Legal Weed Is Hurting the Beer Business
In states that have legalized recreational marijuana, more people are looking to take a bong hit than sip on a hoppy brew.
Research firm Cowen & Company analyzed the state of the beer industry in Colorado, Oregon and Washington—states where both recreational weed is legal and craft beer has become popular. In those states, beer markets have "collectively underperformed" over the last two years, trailing behind beer sales around the country, industry website Brewbound reported.
“With all three of these states now having fully implemented a [marijuana] retail infrastructure, the underperformance of beer in these markets has worsened over the course of 2016,” the researchers wrote.
Domestic brewers like Anheuser Busch-InBev and MilllerCoors have seen the largest drops. Sales volume of premium brews like Coors Light and Bud Light dipped by 4.4%, while economy brews—the regular forms of mainstream beers like Budweiser or Coors—dipped by 2.4%.

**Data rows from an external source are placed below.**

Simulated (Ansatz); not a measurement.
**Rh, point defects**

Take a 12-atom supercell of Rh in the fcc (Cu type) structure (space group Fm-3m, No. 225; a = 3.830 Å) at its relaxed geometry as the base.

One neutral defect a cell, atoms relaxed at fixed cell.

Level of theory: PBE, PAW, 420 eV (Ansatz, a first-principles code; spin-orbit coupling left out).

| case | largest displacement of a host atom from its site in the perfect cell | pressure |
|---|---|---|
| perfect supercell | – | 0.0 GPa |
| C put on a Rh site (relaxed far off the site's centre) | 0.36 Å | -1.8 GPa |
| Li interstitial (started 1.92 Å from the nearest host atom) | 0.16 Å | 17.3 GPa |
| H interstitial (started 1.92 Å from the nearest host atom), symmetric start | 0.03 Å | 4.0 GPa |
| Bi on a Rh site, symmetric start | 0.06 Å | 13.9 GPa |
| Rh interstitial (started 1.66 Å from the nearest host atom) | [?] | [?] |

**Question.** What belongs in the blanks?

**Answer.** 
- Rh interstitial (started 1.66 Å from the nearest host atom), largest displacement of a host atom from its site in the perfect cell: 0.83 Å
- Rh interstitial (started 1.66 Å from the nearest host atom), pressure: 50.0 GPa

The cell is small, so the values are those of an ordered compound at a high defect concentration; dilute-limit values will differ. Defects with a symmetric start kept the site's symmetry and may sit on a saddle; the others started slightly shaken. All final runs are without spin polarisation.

Craft beer also took a hit: Though it continues to grow, smaller breweries aren't performing as well as their counterparts around the nation. Weed's popularity has also started to affect breweries' bottom lines: Individual yearly spending on legal weed has outpaced that of alcohol, a survey found in July.
The shift is most prominent in Denver, where total beer volumes plummeted by 6.4%. The gravitation toward legal weed particularly noticeable in 18 to 25 year-olds, who are using more cannabis yet have also stopped drinking as much alcohol, according to government data.